Thursday, December 1, 2011

Little Sprout or Jolly Green Giant?

Mother Teresa was once asked what she says when she prays to God. She answered, "I don't say anything. I just listen." "What does God say to you then?" they asked. "He doesn't say anything. He just listens. And if you don't understand this, I can't explain it to you."

A Franciscan poster on the Catholic Answers Forum told a story about Mother Teresa speaking at length about a great project she had in mind. I'm not sure what it was, maybe a hospice or something that would take rather a lot of money. When asked how much money she had toward it she said none at the moment but God would provide. When asked what if God didn't provide she is reported to have responded: "Then He's not very interested."

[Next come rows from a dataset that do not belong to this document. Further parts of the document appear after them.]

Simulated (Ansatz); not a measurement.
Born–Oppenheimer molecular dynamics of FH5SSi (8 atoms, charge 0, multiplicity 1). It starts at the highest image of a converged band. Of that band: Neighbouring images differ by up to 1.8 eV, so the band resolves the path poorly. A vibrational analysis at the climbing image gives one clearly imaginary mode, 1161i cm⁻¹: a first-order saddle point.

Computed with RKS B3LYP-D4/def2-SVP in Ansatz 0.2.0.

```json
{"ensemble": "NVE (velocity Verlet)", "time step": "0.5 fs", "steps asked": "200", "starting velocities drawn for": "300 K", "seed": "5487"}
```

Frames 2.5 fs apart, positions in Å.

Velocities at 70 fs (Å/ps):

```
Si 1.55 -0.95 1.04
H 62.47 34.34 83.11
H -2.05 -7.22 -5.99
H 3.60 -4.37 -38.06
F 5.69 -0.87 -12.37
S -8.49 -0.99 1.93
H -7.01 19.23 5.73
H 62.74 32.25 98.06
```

The poster was pointing out her detachment.  She had an idea and would offer this work to the Lord if He provided the means.  If He didn't, then she would move on to something else.  It was, after all, about what God was interested in, not what she was interested in.  If he wasn't interested, neither was she.

God is Interested in You

The Extraordinary Experience: the being "oned" feeling, the experience of Divine Love, the lights, the interior knowing, the physical reactions, the invisible stigmata, all of these things and more, show us something about God. He is interested in us and what we are doing.  What are we doing?  Praying.

But we have this tendency to become overwhelmed by experience.  Of course, I mean, just how ridiculous is it that the Lord of the Universe would be a bit interested in anything I did?  Or in me, personally?  I'm ....  well, nothing, not compared to Him or to anyone I'd expect Him to be interested in.  I believe what is a real perception of the relative importance of ourselves to God can lead us to a skewed response to the presence of Extraordinary Experience. Instead of becoming more interested in the thing that is of interest to God: our prayer, we can easily become more interested in the side effects of praying: the Extraordinary Experiences themselves.

We probably all pray to seek God, not special experiences.  We probably, most of us, never expect anything at all extraordinary to happen to us. So when it does, we are unprepared.

Expect the Extraordinary Because It's Normal 

If you have a packet of radish seeds, and you start a few in a small pot, you plant and water them and expect to see green shoots after a while.  When they appear, you rarely call the neighbors or the newspapers to be witness of this extraordinary event.

When we pray, we a water the Spirit, and that strengthens our Spirit, it grows.  Things sprout, earth gives way, something amazing and new breaks into the Light and opens.  You are the seed, and this seems as extraordinary to you as it would to the shell that holds the germ of the seed if it were a self-aware being.  I mean, srsly, what did we expect?  Did we start praying not believing in God?  Did we think it should be mundane or empty or normal?  We sought to encounter the Divine, and then, we were shocked when we did.

This little sprout of the Spirit is so extraordinary to us, because it connects of us directly to the Infinite Love, that we can halt our own growth, so stunned are we by the sight of what is really just a sprout.  But if we ever want to harvest fruit, that first sprout has to die.  We have to surrender to the forces of the elements, to the Light and Water and Food so that our Spirits mature into ...

Scary.  What will we mature into?  Will we become Mother Teresa or Padre Pio or Saint Faustina?  Would anyone but they want to be them?   You can have a whole handful of roots and seeds and bulbs and unless you are an expert, not know what they will become.  Maybe you're going to be an oak tree or a tulip or a single blade of grass.

Are you willing to keep on keepin' on in prayer and accept what comes?  Are you willing to die to yourself as you know yourself to become what God sees that you cannot?  I'm still working on it.

Most high, glorious God,
enlighten the darkness
of my heart and give me Lord,
a correct faith, a certain hope,
a perfect charity, sense and knowledge,
so that I may carry out
Your holy and true command


(Saint Francis' prayer at the Crucifix of San Damiano)

1 comment:

  1. This is a wonderful post, many thanks. Many writers have written about the importance of frequent, habitual, even constant prayer. Like the Lord's Prayer, our prayer should reflect praise and thanks as well as supplication, contemplation, and communion.
    If we don't ask, and perhaps ask persistently, I think the Trinity is unlikely to respond. Without contemplation and communion, we may not recognize His reponse.